A new report on the F-35
In the year 2000, America got it’s hands on a new advanced fighter jet. The general’s, salesmen/women and all the rest of the war mongers got together to crack open a lavish three-thousand dollar bottle of champagne in celebration of such a feat.
The aircraft, marked as F35, was indeed a new high for the AirForce. At a cost of $82.5 million to $109 million, depending on what model you opt for.
Then, not to be outdone with all of the existing problems of the aircraft as it rolled off the showroom floor, they have now decided to integrate AI into it.
Not to help the pilot with spit-second decisions, but to help the maintenance crew.
If you know anything about aircraft, then you know there is a pretty little maintenance schedule that is religiously followed. Instead, they have decided to turn an advanced fighter jet into a heap of shit destined for the beer can crusher.
A new report on the F-35 revealed how maintenance crews have to constantly fight its terrible AI systems to get anything done.
Artificial Intelligence of the F-35, America’s long-embattled 5th generation stealth fighter jet. Produced by Lockheed Martin and coming in three different flavors, the F-35 relies on an AI system called the Autonomic Logistics Information System (ALIS) to maintain the aircraft. The pitch was that ALIS would keep the F-35 in flying shape cheap and easy.
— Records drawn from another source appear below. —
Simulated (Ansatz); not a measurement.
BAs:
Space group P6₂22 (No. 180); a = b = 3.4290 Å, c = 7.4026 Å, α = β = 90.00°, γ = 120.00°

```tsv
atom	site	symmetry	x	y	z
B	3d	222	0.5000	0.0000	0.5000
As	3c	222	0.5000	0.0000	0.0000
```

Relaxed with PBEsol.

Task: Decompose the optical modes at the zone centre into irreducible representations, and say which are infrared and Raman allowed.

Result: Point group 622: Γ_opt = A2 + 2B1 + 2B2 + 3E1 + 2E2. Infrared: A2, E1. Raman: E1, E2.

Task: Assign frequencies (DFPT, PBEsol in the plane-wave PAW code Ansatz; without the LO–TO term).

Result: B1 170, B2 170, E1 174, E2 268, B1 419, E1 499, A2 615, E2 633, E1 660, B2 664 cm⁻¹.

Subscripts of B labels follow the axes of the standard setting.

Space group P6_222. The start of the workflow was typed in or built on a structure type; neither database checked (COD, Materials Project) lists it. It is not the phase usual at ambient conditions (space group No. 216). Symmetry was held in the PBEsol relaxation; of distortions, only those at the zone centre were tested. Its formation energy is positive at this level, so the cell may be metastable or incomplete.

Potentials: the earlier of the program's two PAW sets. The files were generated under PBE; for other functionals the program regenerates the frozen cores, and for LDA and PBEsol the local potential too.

The reality has been the opposite. ALIS is the backbone of maintenance support for the F-35 aircraft. Squadrons depend on it to support day-to-day flight operations and maintenance activities. ALIS demonstrated poor usability and impeded, rather than facilitated, effective maintenance operations, a recently revealed government report about the F-35’s many failings.
The report comes from the Office of the Director, Operational Test and Evaluation, a Reagan-era Pentagon department that tests American weapons systems. It’s highly classified but the Project On Government Oversight, a non-profit watchdog group that investigates government spending, shook it loose with a Freedom of Information Act Request. The 382-page report is an in-depth indictment of the F-35 from the DoD itself.
Lockheed Martin pitched the AI system ALIS in a YouTube video seven years ago. It compared the system to a cell phone. The idea was that a central server would serve as an information and maintenance hub about the jets. The F-35 has a lot of sensors on it and ALIS would handle the data and tell the maintenance crew what to do with it.
“The F-35 provides more maintenance data from its sensors than any other fighter and ALIS converts that into actionable information to keep F-35s mission ready,” the video said. “ALIS brings the training, planning, maintenance, and support functions together in one system, saving time and money while increasing aircraft availability.”
This is an AI system that runs on a server that requires a room the size of a shipping container to function. It hasn’t gone well. According to the report, ALIS keeps telling support staff that things are wrong with individual F-35’s when everything is fine. “Efforts to tackle the high false alarm rates have so far not yielded major progress towards meeting threshold requirements,” the report said.
The DoD has been attempting to use software filters to screen ALIS’s nonsense, but it doesn’t always work. And every time there’s a new piece of hardware or a software update, everything breaks again. “While it has been refining these filters ever since, a large number of false alarms still results in non-actionable maintenance work orders,” the report said. “One cause of high false alarm rates is that new aircraft software loads, or new versions of hardware, tend to produce new false alarms, and the PHM filters lag the pace of system updates.”
“ALIS had poor usability, required large amounts of maintainer time to complete application tasks, experienced frequent disruptions, did not provide maintainers all desired information and capabilities, and did not present consistent information to maintainers,” the report said. The problems with ALIS were so bad that F-35 maintenance people started to distrust it and developed their own unique workarounds when dealing with the AI system.
The problems with ALIS and the F-35 in general have been public for a long time. Four years ago the Government Accountability Office called out ALIS for being a buggy nightmare that maintenance crews hated using and didn’t trust. In response, Lockheed is replacing ALIS with a system called the Operational Data Integrated Network (ODIN). But ODIN hasn’t been tested yet and is, at first, just about migrating existing ALIS systems into the cloud.
The F-35 has sucked for a long time. It’s got so many issues that it took the Pentagon 382 pages to elaborate on all of them. ALIS is just one of them. The Marines lost an F-35 in South Carolina last year. In 2021, one of the jets shot itself and caused $2.5 million in damage. Despite these and myriad other issues and crashes, the Pentagon is set to spend trillions on this thing and make millions more selling them to its allies.